Master Encryption Key Rotation (Machine Identity KEK)

View as Markdown

Runbook for rotating the site master encryption key used to protect per-org JWT signing private keys and token-delegation credentials at rest.

This is not the same as per-org JWT signing key rotation (see JWT Signing Key Rotation).

Design background: SPIFFE JWT-SVID SDD §3.1.1.

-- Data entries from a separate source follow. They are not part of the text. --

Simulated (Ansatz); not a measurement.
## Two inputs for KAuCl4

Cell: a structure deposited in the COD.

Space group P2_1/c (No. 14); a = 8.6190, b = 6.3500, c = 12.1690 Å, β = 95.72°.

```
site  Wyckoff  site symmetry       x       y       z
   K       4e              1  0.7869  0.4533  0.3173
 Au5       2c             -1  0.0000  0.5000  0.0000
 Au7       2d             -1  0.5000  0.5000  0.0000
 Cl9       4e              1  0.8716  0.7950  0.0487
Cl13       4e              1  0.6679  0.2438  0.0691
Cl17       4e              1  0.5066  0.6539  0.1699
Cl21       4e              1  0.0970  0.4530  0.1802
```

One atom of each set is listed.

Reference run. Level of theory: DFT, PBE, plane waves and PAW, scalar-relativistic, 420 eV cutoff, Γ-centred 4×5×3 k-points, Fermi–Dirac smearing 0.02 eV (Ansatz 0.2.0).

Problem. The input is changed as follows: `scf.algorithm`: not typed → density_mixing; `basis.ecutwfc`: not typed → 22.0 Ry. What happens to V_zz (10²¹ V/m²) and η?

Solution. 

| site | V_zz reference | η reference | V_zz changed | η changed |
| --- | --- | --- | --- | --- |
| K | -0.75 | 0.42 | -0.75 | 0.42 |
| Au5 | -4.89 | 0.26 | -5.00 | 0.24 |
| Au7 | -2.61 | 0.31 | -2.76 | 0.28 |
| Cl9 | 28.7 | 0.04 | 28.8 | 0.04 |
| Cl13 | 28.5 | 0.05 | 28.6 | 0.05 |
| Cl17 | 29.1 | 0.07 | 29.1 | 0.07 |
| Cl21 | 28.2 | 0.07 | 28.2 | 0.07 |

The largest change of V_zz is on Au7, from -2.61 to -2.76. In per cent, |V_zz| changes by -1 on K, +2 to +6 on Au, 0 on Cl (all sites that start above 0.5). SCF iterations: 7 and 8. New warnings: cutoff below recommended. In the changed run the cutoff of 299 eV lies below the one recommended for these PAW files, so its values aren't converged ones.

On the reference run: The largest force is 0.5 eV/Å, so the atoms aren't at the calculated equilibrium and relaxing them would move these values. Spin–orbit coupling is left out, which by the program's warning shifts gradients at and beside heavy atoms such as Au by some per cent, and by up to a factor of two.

API surface: Re-wrap is Core gRPC only today (ReencryptTenantIdentitySecrets via grpcurl with a Forge Admin CLI mTLS certificate). A NICo REST API for the same operation is planned; this runbook will be updated when it ships. There is no nico-admin-cli subcommand for re-wrap.


Concepts

ConceptLocation
Current KEK id (used for new encrypts)[machine_identity].current_encryption_key_id in site config
Key materialSite secrets machine_identity.encryption_keys.<key-id> (base64-encoded 32-byte AES key)
Key id for an existing blobEmbedded key_id inside each ciphertext envelope in the database

Decrypt always loads the AES key named by the envelope’s embedded key_id. The site current_encryption_key_id only selects which key is used when writing new ciphertext.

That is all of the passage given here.